A news item that appeared in the Arizona Republic on November 27 gives a bit of insight into the worlds of homeowner associations and tax foreclosures, and reports a bizarre outcome when those two worlds collided:
A Michigan real estate developer was the highest bidder for a square-inch piece of land in Owen County [Indiana], shelling out $1,752.60 for the parcel in a wooded ravine.
Andy Gutman… had the highest of nine bids and won the postage-stamp-size property on eBay.
Bidding on the .0000000159 of an acre started at $1,500, the amount owed in back taxes, interest and fees after the land went unsold during a recent tax sale.
At the per-square-inch selling price, an acre of the land would have cost more than $7 billion.
After the land’s back taxes are paid, First National Bank in Cloverdale will receive $492.92.
The real estate deal that resulted in the tiny parcel dates to the 1960s, when a homeowners association decreed that only landowners could use Cataract Lake. One resident decided to get around that rule by writing up a deed to his relatives, giving them ownership of a single square inch of his land.
When the owner of the full parcel failed to pay the mortgage on the property, First National Bank foreclosed in 2002, according to county officials. Because of the unusual deed, the bank broke out the 1-inch parcel as a separate plot from the 1.12-acre property, said Angie Lawson, Owen County auditor.
Even though the larger property sold, the taxes kept piling up on the tiny parcel.
This situation is actually a variation on one that occurs fairly commonly: a small bit of land becomes separated from a larger parcel, is forgotten, and ends up the subject of a tax lien foreclosure. What’s weird about this situation is why the small bit was separated from the larger parcel, as a way to get around a restriction imposed by a homeowners’ association.
A second news item, which got considerable attention in the print news media and the blogoshpere, details what I think can only be described as a case of mixing apples and oranges in a decision about whether a landowner should be liable for damages caused by someone else’s intentional wrongdoing on the landowner’s property. This description is from Overlawyered.com:
Twelve years after the event, a jury finds someone to blame for the  bomb attack [at the World Trade Center in New York City] that killed six, injured nearly 1,000, and caused costly business dislocation. The culprit? The Port Authority, an agency whose losses are likely to be ultimately borne by New York and New Jersey taxpayers, motorists and air travelers:
The jury voted unanimously that the Port Authority [then-owner of the WTC] was negligent. It found the authority 68 percent at fault for the bombing, while the terrorists who carried it out were 32 percent at fault.

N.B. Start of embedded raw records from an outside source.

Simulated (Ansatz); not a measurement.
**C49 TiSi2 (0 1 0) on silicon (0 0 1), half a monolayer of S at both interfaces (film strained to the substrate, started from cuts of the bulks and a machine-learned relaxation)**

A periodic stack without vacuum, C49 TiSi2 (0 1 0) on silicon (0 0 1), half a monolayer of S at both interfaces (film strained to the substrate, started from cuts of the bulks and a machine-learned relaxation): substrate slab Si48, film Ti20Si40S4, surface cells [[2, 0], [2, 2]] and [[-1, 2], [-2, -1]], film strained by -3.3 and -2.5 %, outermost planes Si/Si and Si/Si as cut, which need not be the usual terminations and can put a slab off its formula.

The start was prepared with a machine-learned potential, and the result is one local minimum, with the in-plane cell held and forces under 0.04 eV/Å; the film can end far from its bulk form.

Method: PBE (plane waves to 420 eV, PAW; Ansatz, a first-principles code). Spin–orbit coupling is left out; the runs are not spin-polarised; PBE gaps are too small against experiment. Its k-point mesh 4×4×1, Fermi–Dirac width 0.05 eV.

[T]he plaintiffs’ lawyer said that because the jury apportioned more than half the blame to the Port Authority, the agency will have to pay 100 percent of any damages for pain and suffering, the so-called non-economic damages, that might be awarded.
Regardless of how the blame was shared, the Port Authority would have to pay 100 percent of any economic damages, like lost business, he said.
…And this from [the Plaintiffs’ lawyer]: “The case was never about blaming the terrorists.” Well, of it wasn’t, from his point of view, was it? (Anemona Hartocollis, “Port Authority Found Negligent in 1993 Bombing”, New York Times, Oct. 27).
So there you have it. “What is robbing a bank compared with founding a bank?” wrote Bertolt Brecht, and now we learn that being the target of a terrorist act carries with it more than twice as much responsibility for the resulting damage as actually planting and detonating the bomb. The jury’s (and plaintiff’s lawyer’s) rationale was that security experts had warned that the use of car bombs was on the rise, and yet the Port Authority did not take the (massively disruptive to its tenants) step of closing its enormous underground garage to the public.
So a jury was asked to compare the responsibility of criminals who deliberately bombed a building with the building owner’s responsibility for failing to prevent the bombing, and came up with the bizarre result that the building owner had the greater responsibility. Who was it who said, “truth is stranger than fiction?”